Ultra Compact low cost two mode squeezed light source

Quantum-correlated states of light, such as squeezed states, constitute a fundamental resource for quantum technologies, enabling enhanced performance in quantum metrology, quantum information processing, and quantum communications. The practical deployment of such technologies requires squeezed-light sources that are compact, efficient, low-cost, and robust. Here we report a compact narrowband source of two-mode squeezed light at 795 nm based on four-wave mixing in hot 85Rb atomic vapor. The source is implemented in a small, modular architecture featuring a single fiber-coupled input, an electro-optic phase modulator combined with a single Fabry-Perot etalon for probe generation, and two free-space output modes corresponding to the signal and conjugate fields. Optimized for low pump power, the system achieves up to -8 dB of intensity-difference squeezing at an analysis frequency of 0.8 MHz with a pump power of only 300 mW. The intrinsic narrowband character of the generated quantum states makes this source particularly well suited for atomic-based quantum sensing and quantum networking, including interfaces with atomic quantum memories. Our results establish a versatile and portable platform for low-SWaP squeezed-light generation, paving the way toward deployable quantum-enhanced technologies.

💡 Research Summary

The authors present a compact, low‑cost, and low‑SWaP source of narrowband two‑mode squeezed light at 795 nm, generated via four‑wave mixing (FWM) in hot ^85Rb vapor using a double‑Λ configuration. The central innovation lies in simplifying the probe‑beam generation stage: a single electro‑optic phase modulator (EOPM) driven at 3.04 GHz creates the required frequency‑shifted sideband, and a single Fabry‑Perot etalon (FSR ≈ 15 GHz, finesse > 30) filters out all unwanted sidebands, delivering a clean probe beam with minimal added intensity noise. This architecture replaces more complex schemes such as double‑pass acousto‑optic modulators (AOMs) or Mach‑Zehnder electro‑optic modulators (MZ‑EOMs) that typically require multiple crystals, interferometric bias control, and several etalons, all of which increase loss, technical noise, and system footprint.
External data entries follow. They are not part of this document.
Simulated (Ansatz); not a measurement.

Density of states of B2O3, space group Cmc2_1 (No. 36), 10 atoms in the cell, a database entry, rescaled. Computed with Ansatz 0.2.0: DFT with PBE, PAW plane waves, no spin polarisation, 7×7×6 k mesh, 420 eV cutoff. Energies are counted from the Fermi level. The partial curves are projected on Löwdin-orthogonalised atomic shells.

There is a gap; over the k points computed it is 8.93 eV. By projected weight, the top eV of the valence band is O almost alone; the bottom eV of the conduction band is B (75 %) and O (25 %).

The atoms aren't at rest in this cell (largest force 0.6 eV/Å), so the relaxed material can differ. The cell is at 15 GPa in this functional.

In the experimental setup, a 795 nm external‑cavity diode laser is amplified to 300 mW by a tapered amplifier and serves as the pump. A small fraction of the pump is frequency‑down‑shifted by the EOPM to generate the probe, which is then injected together with the pump into a 12.5 mm isotopically pure ^85Rb vapor cell heated to ≈110 °C. The pump and probe are orthogonally polarized and intersect at a small angle (~0.5°) inside the cell, satisfying the two‑photon Raman resonance (Δ₂ ≈ –8 MHz) while the one‑photon detuning is set to 0.9 GHz. The FWM process amplifies the probe (gain ≈ 15) and creates a conjugate beam at the complementary frequency. After the cell, a polarizing beam splitter removes residual pump light, and the probe and conjugate are directed to a balanced photodetector. The intensity‑difference noise is measured with a spectrum analyzer (RBW = 30 kHz, VBW = 300 Hz). A delay line in the conjugate arm compensates for slow‑light effects.

The key performance metrics are: (i) up to –8 dB of intensity‑difference squeezing relative to the shot‑noise limit (SNL) at an analysis frequency of 0.8 MHz; (ii) a squeezing bandwidth extending to ≈3 MHz; (iii) total detected optical power of ≈270 µW (probe ≈ 150 µW, conjugate ≈ 120 µW) after amplification; and (iv) system noise contributing roughly 1 dB of degradation, primarily from residual pump scattering and electronic detector noise. The authors model internal atomic absorption as fictitious beam splitters with transmissivity η, showing that the achievable squeezing is fundamentally limited by these intrinsic losses rather than by the probe‑generation stage.

Comparative measurements of probe‑beam noise demonstrate that the EOPM + single‑etalon configuration yields the lowest initial intensity noise among three tested methods (double‑pass AOM, MZ‑EOM with three etalons, and the proposed EOPM scheme). The reduction in optical components directly translates into lower insertion loss, fewer sources of excess phase and amplitude noise, and eliminates the need for interferometric stabilization.

From a practical perspective, the entire optical train—including fiber‑coupled input, EOPM, etalon, vapor cell, and free‑space output—fits within a footprint of less than 10 cm and consumes under 1 W of RF power in addition to the 300 mW optical pump. This makes the source amenable to field deployment, integration with portable atomic clocks, quantum memories, and quantum‑enhanced sensors that require narrowband light matched to atomic transitions.

In conclusion, the work establishes that high‑quality squeezed light does not necessitate elaborate, power‑hungry modulation schemes. By adopting a minimalistic yet carefully engineered architecture, the authors achieve near‑optimal squeezing limited only by the intrinsic properties of the hot‑Rb medium. This paradigm offers a clear pathway toward truly deployable quantum‑enhanced technologies, bridging the gap between laboratory‑scale demonstrations and real‑world applications in navigation, timing, precision spectroscopy, and secure communications.